Global Money Supply Aggregates
- US, China, EU, Japan, UK
- Korea, India, Canada Australia
- Taiwan, Brazil, Swiss, Russia, Mexico
- Thailand, Indonesia, Singapore
** Removed Saudi (currency is pegged, doesn't reflect capital flows well, unless TV starts publishing USDSAR 12M forwards)
** Removed Vietnam (currency is pegged and they publish their money supply data once a year)
** Removed Hong Kong (currency is pegged)
Unfortunately, TV Pine can only take in 40 tickers, Each country has Money Supply Data adjusted against its FX to USD. The formula in TV only can contain 10 tickers. So would recommend doing it up yourself on the first big 5 countries (or currency bloc eg EU). Anyway US and China constitute close to 50% of the global money supply. However, one can argue whether money supply data (broad money) is valid nowadays. But I would bring up that this is just for comparison and trend purposes. Yes, M3 was removed from the US Fed data releases in end-2005. Aggregating all of the above tickers yield me around 120tn of money supply, USD-adjusted.
There's pretty much other countries that should be included but due to the lack of data and small size of the country, it is omitted.
Examples:
- Heavily Sanctioned: Iran (400-500bn) and Iraq (200-300bn)
- No Data/Bad Data: Algeria (100bn), Bangladesh (110bn)
- Fallen Angels: Venezuela (100bn?), Argentina (120bn)

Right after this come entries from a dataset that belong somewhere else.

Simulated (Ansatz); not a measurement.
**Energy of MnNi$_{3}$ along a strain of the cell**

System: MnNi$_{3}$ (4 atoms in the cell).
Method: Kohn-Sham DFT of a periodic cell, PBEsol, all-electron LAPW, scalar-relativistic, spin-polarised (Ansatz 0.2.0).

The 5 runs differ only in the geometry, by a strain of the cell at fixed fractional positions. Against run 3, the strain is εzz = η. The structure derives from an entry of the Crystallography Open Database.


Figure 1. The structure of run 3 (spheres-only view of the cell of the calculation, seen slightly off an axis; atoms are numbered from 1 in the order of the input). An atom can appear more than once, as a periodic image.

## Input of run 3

- 400-500bn club: Israel, Turkey, Poland, Sweden, Ireland, UAE, Msia, Chile
- 200-300bn club: Norway, Czech, Philippines, S.Africa, New Zealand, Egypt, Denmark, Qatar
- 100bn club: Colombia, Lebanon, Pakistan, Morocco, Romania, Hungary, Nigeria, Kuwait
- GDP 100bn club: Peru, Kazakhstan, Angola, Sudan, Ukraine, Ecuador
All these could add up to 10-15tn money supply, but with currencies with bad adoption on some. End of the day, we still living in a dollarized world, with the big 20-30 nations taking up to 80% of the officially published money supply. The unfortunate issue is that the money supply data isn't that forward-looking. A simple linear extrapolation of historical 3-month rolling average for next month estimates can be decent, with possibility of manual meddling to add adjustments on huge macro-events eg QE infinity. Also, the official money supply only gets updated at the start of the month, so you would see great increases in money supply data. So it would be important to keep tabs on macro policies especially debt issuance, QE / open market operations, repos and liquidity injections.
Perhaps, additional tweaking would be inflation-adjusting this. Against SPX, some housing index, crude oil, gold.